Design Matters again

I heard on the Today programme this morning about the initiative by the V&A Museum in London to boost the status of design and technology as a subject in our schools. Looking back over the posts on this blog, it seems several years now since the subject generated a post on its own. Maybe this is because of the overwhelming narrative that the only subjects of worth are those in the EBacc, so beloved of Ministers.

This blog has never accepted the view that the EBAcc represented a broad and balanced curriculum, and has certainly made the point that subjects more related to real life and the working world of many millions of citizens deserves more appreciation in our schools. Can our schools currently help produce the next generation of designers to power future companies that will rise to the heights of Apple?

The recent commemorations of D-Day reminded me both of the part played by Hobart’s funnies in the landings and of the importance of the Bailey bridge, an early example of which can still be found on Port Meadow, just down the road from where I live in Oxford. Both are examples of good design fitting a purpose.

However, there will be a problem teaching design and technology as a subject to everyone in our schools unless there is a real push on recruitment into teacher training.

Design and Technology currently languishes as the subject at the foot of the recruitment table, with the worst record on the percentage of required places on ITT courses being filled. The V&A could help to inspire a scholarship scheme such as for physics, chemistry and some other subjects, as part of the conference it is hosting today. If design and technology is so important, then so are those that teach it.

There is a lot of information around, not least on TeachVac, about where the schools trying to recruit design and technology teachers are located, but it requires more forensic analysis of the School Workforce Census to discover those schools where the subject has either been eliminated from the curriculum or severely curtailed. I also suspect that in some cases art and design and technology have become merged into a single department or faculty with consequent effects on both curriculum areas.

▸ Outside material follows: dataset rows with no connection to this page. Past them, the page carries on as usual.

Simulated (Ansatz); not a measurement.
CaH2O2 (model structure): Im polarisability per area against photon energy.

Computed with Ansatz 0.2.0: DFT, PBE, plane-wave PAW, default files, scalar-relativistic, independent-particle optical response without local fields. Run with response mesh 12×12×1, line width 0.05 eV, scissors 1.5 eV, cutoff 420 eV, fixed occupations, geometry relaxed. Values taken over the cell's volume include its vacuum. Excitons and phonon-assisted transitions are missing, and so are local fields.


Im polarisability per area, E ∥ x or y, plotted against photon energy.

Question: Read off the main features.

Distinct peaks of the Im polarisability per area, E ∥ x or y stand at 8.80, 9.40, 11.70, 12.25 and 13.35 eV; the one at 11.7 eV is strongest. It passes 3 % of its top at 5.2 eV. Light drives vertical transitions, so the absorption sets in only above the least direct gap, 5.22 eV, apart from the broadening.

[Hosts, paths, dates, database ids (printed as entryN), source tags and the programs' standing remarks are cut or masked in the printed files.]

I am sure that toy manufacturers can also play a part in awakening more interest in the subject by creating making toys rather than playing screen-based games. If in order to progress and win a game you needed to demonstrate making skills that might prove an incentive for the learning how to make and mend rather than use and throw that so characterises many areas in our consumer society from fashion to food. If we make our meals, are we less likely to waste the food?

Design and technology needs a series of champions to raise the profile of the subject in our schools. I hope that the conference as the V&A, a wonderful repository and showcase for the applied arts, design and technology will be the start of the revival in the fortunes for the subject in our schools.

2 thoughts on “Design Matters again

  1. I had never heard of Hobart’s ‘funnies’.

    Leaving aside my historical ignorance, you’re right about the low status of D&T. This is influenced, as you say, by the focus on academic EBacc subjects and Progress 8 which only allows one ‘extra’ subject in the P8 bucket.

    But it’s also influenced by an unfortunate national tendency to see practical subjects as something for the lower sets. This was true even in the early sixties when girls deemed academic in my school were steered away from art and needlework.

    It’s no longer the case that boys do woodwork/metalwork and girls do sewing and cooking. But these subjects are being shut out as a combination of league table pressures, expense and the perception, described above, that subjects with a practical element are somehow easier.

    • Janet,

      Hobart was an engineer and tank officer that designed the range of vehicles based on tank bodies that cleared mines – flails; bridged gaps and small streams and undertook various other tasks to support the landings and the subsequent advance. There were also the DD tanks that were launched at sea with canvas sides. The rough weather meant that they were no as successful on D-Day as they might have been. In the US zone, there were launched too far out and almost all were swamped and sank.

      I agree with your comments on my post and good to hear from you again. Hope you have a great summer.